Matapihi land owners are meeting with city council staff over the weekend to discuss resuming the construction of the Southern Pipeline project across Maori land.
The city council’s intention to install the pipeline over a paper road on an orchard has been stalled since July, although local owners have been expressing concerns about a lack of communication with the council over the planned pipeline since last October when they took the issue to the Maori Land Court.
The disputed paper road. Photo: Supplied.
“It’s over the weekend,” says Tauranga city council chief executive Garry Poole. “It’s a hui out there on site and its really just around some issues on the paper road, just getting some clarification from the parties about the paper road.”

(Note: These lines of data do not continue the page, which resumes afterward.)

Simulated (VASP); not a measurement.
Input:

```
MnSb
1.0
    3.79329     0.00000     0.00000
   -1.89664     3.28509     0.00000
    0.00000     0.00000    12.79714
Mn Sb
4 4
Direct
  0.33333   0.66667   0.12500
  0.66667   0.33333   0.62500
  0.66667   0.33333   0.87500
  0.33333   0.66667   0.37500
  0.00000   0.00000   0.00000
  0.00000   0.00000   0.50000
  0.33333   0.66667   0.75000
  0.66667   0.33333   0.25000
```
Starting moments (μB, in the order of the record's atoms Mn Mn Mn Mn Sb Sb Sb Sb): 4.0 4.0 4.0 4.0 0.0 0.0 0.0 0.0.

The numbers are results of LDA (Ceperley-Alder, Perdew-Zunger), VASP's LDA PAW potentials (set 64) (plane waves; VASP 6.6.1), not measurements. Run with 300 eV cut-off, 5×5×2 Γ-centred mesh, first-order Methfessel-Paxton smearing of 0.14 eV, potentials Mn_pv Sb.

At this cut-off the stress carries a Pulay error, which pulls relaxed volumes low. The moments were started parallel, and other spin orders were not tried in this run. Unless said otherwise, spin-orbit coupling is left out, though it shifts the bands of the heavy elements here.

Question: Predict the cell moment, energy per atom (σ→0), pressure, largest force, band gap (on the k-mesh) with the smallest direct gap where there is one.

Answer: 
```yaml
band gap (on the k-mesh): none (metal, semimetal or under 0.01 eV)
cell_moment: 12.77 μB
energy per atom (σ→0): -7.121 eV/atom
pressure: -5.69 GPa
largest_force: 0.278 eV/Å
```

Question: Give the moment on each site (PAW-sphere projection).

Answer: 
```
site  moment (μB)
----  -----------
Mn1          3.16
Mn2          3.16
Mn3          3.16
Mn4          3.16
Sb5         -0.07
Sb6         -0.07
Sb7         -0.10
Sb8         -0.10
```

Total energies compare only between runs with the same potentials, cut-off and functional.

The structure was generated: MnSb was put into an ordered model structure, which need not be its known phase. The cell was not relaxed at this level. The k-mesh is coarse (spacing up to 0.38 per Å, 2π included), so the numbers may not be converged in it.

Garry denies the accusation made to SunLive the council is going to be negotiating by chequebook.
“No. We don’t need to take a cheque book. We need to sort out where the pipes are going and what is the impact of the pipes, and talk to the adjoining property owners, etcetera,” says Garry.
“It’s really very much a discussion, so we all know what is coming in the next round of work.”
Maori land owners locked their orchard gates against the $102 million project in July, after learning the council intended cutting 12 avocado trees from the easement of the disputed paper road.
Construction has continued in the link under the highway to the treatment plant at Te Maunga.
The weekend discussions are an operational matter involving city council staff and contractors, and the property owners and the community.
“Being realistic about it, there will be I don’t know how many more meetings because as part of the process we are constantly talking to the community, so we can respond, adapt to concerns or issues that are raised both by them and by ourselves,” says Garry.
“This is just part of the process we go through when we are doing a project of this kind of magnitude.”
Maori owners challenged the previous standard of consultation in July saying they weren’t consulted about the paper road that is described in some early documents as a ‘Maori access way’, and not a paper road at all.
For some Matapihi land owners the pipeline is just the latest of a series of sequestrations of their land.
The Mount Maunganui Wharf and port area was built on 90 hectares of Matapihi owned land seized under the Public Works Act and for which they received no compensation. Part of the Tauranga airport land was similarly seized.
While the Matapihi community has made a significant contribution to the growth of Tauranga through the wider community’s use of its former lands, Matapihi itself has no sewerage, inadequate running water, and residents will not be able to connect to the $102 million southern Pipeline which will be carrying the sewerage from Omokoroa, Te Puna and The Lakes at Tauriko across their land.
After the rail bridge was completed across the harbour in 1924, about 30 mainly Matapihi residents died while crossing the bridge, mostly leaping to avoid being stuck by trains. They drowned at a rate of about one each year until a foot bridge was finally built in the mid-1950s.
Until the Maungatapu causeway was built in the 1959s, the only vehicle access to Tauranga from the Mount and Matapihi was via Welcome Bay. But Matapihi’s perceived distance from the city is partly strategic, says one owner who didn’t want her name published.
“The elders fought to remain rural because they knew that if we didn’t keep it rural, it (their land) would be taken much faster.
“Maungatapu is virtually lost to the Maori community, rated off their own land. Huria has very little land. Bethlehem is getting crowded. Tauranga city has run out of land and its moving out and it’s going to hit Maori land wherever it goes.
“In terms of city and community development, It is not going to help the city to have Maori people disconnected with their land. The opposite should be happening.”